All Change Is People Change

I have a theory about change: All change is people change.

Without support, change dies, or it doesn’t get started at all. Without the buy-in from people in your workplace, change doesn’t get out of the idea stage. We end up looped in a cycle of planning, thinking and more planning – but stay trapped in the starting blocks, and don’t see anything actually… happen.

In designing a piece of work with MBIE recently, we got to talking about the Deliverology framework, designed in the UK. Deliverology is a striking and almost embarrassing method for public service transformation. Why is it embarrassing? Because we need it in the first place!

The framework, now applied globally, follows a simple, powerful process to get ideas moving into implementation.

Make no mistake, the need for this initiative is very real. Thanks to shifting priorities, political pressure, difficulty in measuring success and a track record of failure, getting ideas into implementation is no small feat. I’m all about this stuff – I even wrote a book about it! 

As you can imagine, there’s all sorts of theory that sits behind the Deliverology method – implementation requires lots of technical components, like alignment, accountability, resourcing, monitoring and reporting. 

The most powerful and effective piece of the Deliverology puzzle, however, is in the establishment of a ‘delivery unit’ – a small team of people who are focused exclusively on getting key things done and pushing boundaries. Basically, a “Get Shit Done” crew.

This paints an interesting picture. Despite all of our cleverness and thinking, the most important driver to getting things moving is in the people. 

“He aha te mea nui o tea o? He tangata, he tangata, he tangata” – Maori proverb

(What is the most important thing in the world? It is people, it is people, it is people.)

I had a timely reminder of how critical this is, in working with a client just this week. This community-facing unit is part of one of NZ’s largest public organisations, where corporate compliance, process and BAU gobble up ever-increasing amounts of time.

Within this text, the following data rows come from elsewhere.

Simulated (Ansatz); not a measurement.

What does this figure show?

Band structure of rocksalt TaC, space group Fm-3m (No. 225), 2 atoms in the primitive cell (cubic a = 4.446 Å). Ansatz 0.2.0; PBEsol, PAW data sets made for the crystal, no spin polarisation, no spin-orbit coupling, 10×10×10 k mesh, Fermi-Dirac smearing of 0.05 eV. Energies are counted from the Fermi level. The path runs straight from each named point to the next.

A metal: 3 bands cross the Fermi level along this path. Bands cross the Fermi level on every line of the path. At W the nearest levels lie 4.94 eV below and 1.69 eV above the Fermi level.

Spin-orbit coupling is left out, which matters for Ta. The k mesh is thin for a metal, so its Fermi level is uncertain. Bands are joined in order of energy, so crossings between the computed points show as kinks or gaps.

They have a new staff member starting shortly, tasked with changing the way programming is designed and delivered. Their plan? To intentionally keep that person out of key meetings for the first few weeks – basically, keep them totally under the radar - before they get trapped in the wheel! Change by stealth.

Why are they doing this? Because they know the only way to get things moving is to have the right people doing the right stuff – and avoiding the wrong stuff!

The client example above is a best-case scenario – taking someone fresh and keen and letting them loose in the right direction. Most of the time, it’s not that easy. Generally, the people we’re working with come with baggage – history, habits, fears and preferences. Bringing the rest of our team on board with new strategies, tools, policies or structures means tackling those things head on.

Stinks of hard work, doesn’t it? Yeah. But people really are the key – whether you’re pushing boundaries or nudging edges. Despite a fear-inducing article popping up every few months telling us that the robots are going to take all our jobs, right now our efforts depend on the actions of humans. It stands to reason then, that if you can’t get people behind you and shifting in the same direction, you’re not going to get where you’re going.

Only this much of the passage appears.